A New Model for a New Province

By Robin G. Jordan

The news of the unveiling of the constitution of the new Anglican Church in North America the first week in December has generated a great deal of excitement and a lot of speculation on the Internet. From different sources I have gleaned two conflicting accounts of what is going to happen in Wheaton, Illinois, at the Common Cause Partnership Council meeting on December 3. The first is that the draft constitution for the new province will be made public after the CCP Council has received it. It will remain a draft for up to a year until it is ratified, during which time public comment will be invited. The second is that if the CCP Council approves the draft constitution, it will no longer be a draft constitution. It will be the constitution for the new province. It then will be sent to each Common Cause Partner to ratify. They can ratify it and become a constituent judicatory in the new Anglican Church in North America or they can decline to ratify it in which case they will not be included the new province. Both accounts come from within the Common Cause Partnership, from individuals in a position to know what is going on.

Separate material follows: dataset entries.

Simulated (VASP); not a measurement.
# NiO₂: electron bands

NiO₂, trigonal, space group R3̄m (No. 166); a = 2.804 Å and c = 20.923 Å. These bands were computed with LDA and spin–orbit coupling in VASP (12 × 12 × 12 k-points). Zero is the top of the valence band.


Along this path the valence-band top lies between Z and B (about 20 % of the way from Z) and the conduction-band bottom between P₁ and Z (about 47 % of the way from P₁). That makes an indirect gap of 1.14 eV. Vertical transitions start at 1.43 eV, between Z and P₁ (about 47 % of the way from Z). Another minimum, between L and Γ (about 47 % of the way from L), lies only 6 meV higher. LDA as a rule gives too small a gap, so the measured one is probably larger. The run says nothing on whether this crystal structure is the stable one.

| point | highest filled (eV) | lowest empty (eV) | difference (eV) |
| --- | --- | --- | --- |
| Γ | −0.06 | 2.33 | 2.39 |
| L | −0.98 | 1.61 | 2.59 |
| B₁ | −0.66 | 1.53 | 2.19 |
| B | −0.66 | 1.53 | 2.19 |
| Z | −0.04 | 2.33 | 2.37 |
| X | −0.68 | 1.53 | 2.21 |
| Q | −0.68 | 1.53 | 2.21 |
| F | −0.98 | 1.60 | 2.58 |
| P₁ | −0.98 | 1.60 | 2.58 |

While it may be rather late to be proposing a model for the new province, one model the Common Cause Partnership Council might want to consider for the new province is a modification of the Australian model for an Anglican province. [1] In this modification of the Australian model the constituent judicatories of the new Anglican Church in North America would be non-geographical. They would be based primarily upon theological affinity. In practice this means that a particular region or locality of the United States or Canada might have two or more judicatories of the new province represented in it—one confessional, one Anglo-Catholic, and so on. Existing and newly formed or admitted judicatories would be free to plant new churches and to organize new networks of churches throughout the entire territory of the new province.

While the new province might initially consist of the four breakaway Episcopal dioceses and Common Cause Partners, existing and newly formed churches in the new province would be free to network together and to form new judicatories in the province. Existing networks of churches and newly formed networks of churches outside the province seeking admission to the new province would not be required to amalgamate or merge with an existing judicatory in order to gain admission to the province. They would be admitted as a new judicatory if they so desired. Clergy and congregations would be free to transfer from one judicatory to another without any loss of pension contributions or property.

The constituent judicatories of the new Anglican Church in North America would be relatively autonomous in such matters as liturgy, doctrinal and worship standards, ordination of women, and the like. This autonomy would make room for the significant differences between the theological schools of thought represented in the new province. For example, confessional evangelicals have a different understanding of the Eucharist than Anglo-Catholics. Practices like reservation and extended communion are not acceptable to confessional evangelicals nor is a liturgy that gives expression to the idea that the Eucharist is in some way a sacrifice.
The new province would not have a strong central authority. The locus of power would be a network of judicatory-to-judicatory relationships. A number of critical decisions of the provincial General Synod would require the ratification of a majority of all the judicatories. Individual judicatories would be given the liberty of choosing not to apply a provincial canon in a number of cases. For example, a judicatory would, if it chooses, be able not to use the common liturgy that the new province develops and to adopt an existing liturgy (e.g. 1662 or 1928 BCP) or a liturgy that it develops itself. The primate of the new Anglican Church in North America would also serve as the bishop of a constituent judicatory.

This modification of the Australian model for an Anglican province would enable the theologically disparate group of Anglicans and Episcopalians—Anglo-Catholics, charismatic evangelicals, and confessional evangelicals—that has become disaffected from the Anglican Church of Canada and The Episcopal Church over these provinces’ theological and moral innovations, to coexist more or less peacefully in the new Anglican Church in North America. It would give the different theological schools of thought represented in the new province freedom to plant new churches and organize new networks of churches across the United States and Canada. It would also make the new province more representative of global Anglicanism.

I hope that the CCP Council has the foresight and wisdom to adopt a model for the new Anglican Church in North America, which is flexible enough for the world’s seventh largest mission field and the world’s largest English-speaking mission field—a model which makes ample room in the new province for new networks of churches and does not limit the new province to the four breakaway Episcopal dioceses and the Common Cause Partners. We will find out whether it does on December 3.

Endnotes:
[1] In What’s Up Down Under? Dale Rye describes the Australian model of an Anglican province and discusses the unique history of the Anglican Church in Australia that produced that model. I have adapted the model to North America.